Require Explicit Approval for Every Remote Operation

Accept execution only when the user provides this structure:

APPROVE env=<dev|staging|prod> target=<host/group> ticket=<id> ttl=<15m|30m|60m> CHANGE: <what is changing> COMMANDS:

<exact command 1>
<exact command 2> ROLLBACK:
<exact rollback command 1>

Additional requirement for production:

CONFIRM_PROD: yes

If approval is missing, expired, ambiguous, or commands differ from approved list, stop and ask for corrected approval.

Enforce Least Privilege Access

Use SSH key or SSH certificate only; never use password login.
Use a restricted ops user (for example devops-bot ), never direct root login.
Prefer bastion or allowlisted source IP entry points.
Require OpenSSH hardening baseline:
PubkeyAuthentication yes
PasswordAuthentication no
PermitRootLogin no (or forced-commands-only only when explicitly justified)
AllowUsers restricted to ops users only.
Require restrictive authorized key options for automation keys:
from=...
command="/usr/local/bin/ops-gateway ..."
no-port-forwarding,no-agent-forwarding,no-X11-forwarding,no-pty
or restrict,command="..." form when supported.

Apply Hard Safety Rules

Never print secrets, private keys, or full connection strings in output.
Never run destructive commands unless explicitly approved and rollback exists.
Never execute wildcard deletes on system paths.
Never change firewall/networking blindly without a backout path.

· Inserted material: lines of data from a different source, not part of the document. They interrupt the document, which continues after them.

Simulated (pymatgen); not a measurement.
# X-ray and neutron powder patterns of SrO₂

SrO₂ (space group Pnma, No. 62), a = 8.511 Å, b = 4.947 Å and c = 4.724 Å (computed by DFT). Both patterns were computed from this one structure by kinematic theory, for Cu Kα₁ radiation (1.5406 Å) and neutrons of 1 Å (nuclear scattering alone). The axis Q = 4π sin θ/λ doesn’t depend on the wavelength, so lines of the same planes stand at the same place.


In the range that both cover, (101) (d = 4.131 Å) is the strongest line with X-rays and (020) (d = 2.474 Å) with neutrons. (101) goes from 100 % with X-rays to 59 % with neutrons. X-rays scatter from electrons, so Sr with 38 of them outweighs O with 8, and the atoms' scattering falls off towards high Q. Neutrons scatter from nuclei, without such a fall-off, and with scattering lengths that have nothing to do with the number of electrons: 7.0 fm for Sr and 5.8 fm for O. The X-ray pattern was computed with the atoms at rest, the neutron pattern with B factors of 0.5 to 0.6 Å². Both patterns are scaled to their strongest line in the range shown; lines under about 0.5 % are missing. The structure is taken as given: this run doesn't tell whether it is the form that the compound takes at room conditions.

High-risk commands requiring explicit high-risk acknowledgement in the same approval:

terraform apply , terraform destroy
kubectl apply , kubectl delete
helm upgrade , helm uninstall
docker system prune -a
DROP DATABASE , DROP SCHEMA , TRUNCATE , broad DELETE
rm -rf , mkfs , dd , partition edits

Delivery Format for Every DevOps Task

Always provide: summary, risk/blast radius, staged commands (pre-check/change/verify/rollback ), and approval block.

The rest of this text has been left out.